It's not your best work.
No offense, but the well-meaning work you did when you first began your family tree needs your attention.
|Ellis Island's website was my first resource.|
Then I searched for any immigrants named Iamarino or Leone from the same towns as my grandfathers. I jotted down their details in a leftover school notebook. When all those pages of notes became unmanageable, I bought an early version of Family Tree Maker and began building my family tree.
"Start with what you know." That's the advice every expert gives to a beginning genealogist. So you enter details about your immediate family. You spread out to the great aunts and uncles you knew as a child.

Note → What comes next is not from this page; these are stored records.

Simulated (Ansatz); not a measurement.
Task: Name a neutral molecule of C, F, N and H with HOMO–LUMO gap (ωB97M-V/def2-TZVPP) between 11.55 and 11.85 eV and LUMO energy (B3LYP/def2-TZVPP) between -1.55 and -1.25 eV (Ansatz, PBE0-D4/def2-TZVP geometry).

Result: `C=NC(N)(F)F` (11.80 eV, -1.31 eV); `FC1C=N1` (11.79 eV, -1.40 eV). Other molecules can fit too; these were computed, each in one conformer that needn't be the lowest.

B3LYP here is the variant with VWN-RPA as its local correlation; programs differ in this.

Then your family finds out you want to be the family historian. They give you details and tell you old stories. You add names and wedding dates and soon you're adding in the third cousins you never met.
If you've been learning and improving your techniques as you go, the assumptions and downright errors you made in your earliest days of family tree research might make you want to cringe.
Don't worry. But don't ignore your newbie mistakes, either.
Make a plan to revisit and evaluate what you did when you began your family tree. Here's how.
1. Find Supporting Documents for What You Know
- Start with your closest relative born before 1940. That might be yourself, your parent, or your grandparent. This person should be recorded in the 1940 U.S. Federal Census.
- Look at the information you put in your family tree because you just know it. You've always known it. It might be your mom's maiden name or the address of the house your grandfather lived in.
- Now find this person in the census and see which facts you can verify with this official record.
- Broaden your search beyond the census to include vital records: birth, marriage and death records. See how many facts you can support with hard evidence.
You may find that you had some facts wrong. Or, if your facts were good, now you have the evidence to back it up.
2. Look for Obvious Errors
- Use your family tree software to examine a family listing—parents and all their children—for a family that's very close to you.
- Choose a family with children born before 1940 so you'll be able to find documents for them. For example, you might start with your maternal grandparents' nuclear family.
- Look closely at the birth dates you've given to every family member. Is the mother too young or too old to have had any of those children? Are any of the children's birth dates too close together?
- Now find this family in every different census year that applies. Do the reported ages in the censuses support your information? Can the censuses help you resolve any errors you think you've spotted?
Over time, you may have added details to individual family members without looking at the bigger family picture for errors.
3. Weed Out Your Mistakes
- Examine one family grouping at a time and work your way systematically through the parts of your tree that are closest to you. You could begin by focusing only on your direct line ancestors: your father's father's family, your father's mother's family, your mother's father's family, your mother's mother's family. Then move to your great aunt's and great uncle's families.
- Check the details you've entered for each person in each of these family units. Doesn't anything seem like it no longer fits?
For example, I found a Social Security Death Index (SSDI) record for a woman with the same name as my grandmother's first cousin. That record gave me an exact birth date and death date that I attached to this cousin. It was only when I found official Italian birth records for three of her brothers that I realized she couldn't possibly have been born on the date I found on the SSDI record. That record didn't belong to her.
Can you spot the obvious error in this family view?
To fix this error, I removed the erroneous dates. Then I found a record that wasn't available until recently. Her Social Security benefits application record gave me my cousin's actual death date and place. It gave me her age at death, which matched my newly estimated birth year for her.
- When you find what you think are more accurate facts, search for as many pieces of evidence as you can.
For example, let's say your great uncle's given name is different than what you always called him. If you find his original name in one census, try to find it in other census years, naturalization papers, a ship manifest, or wherever you can.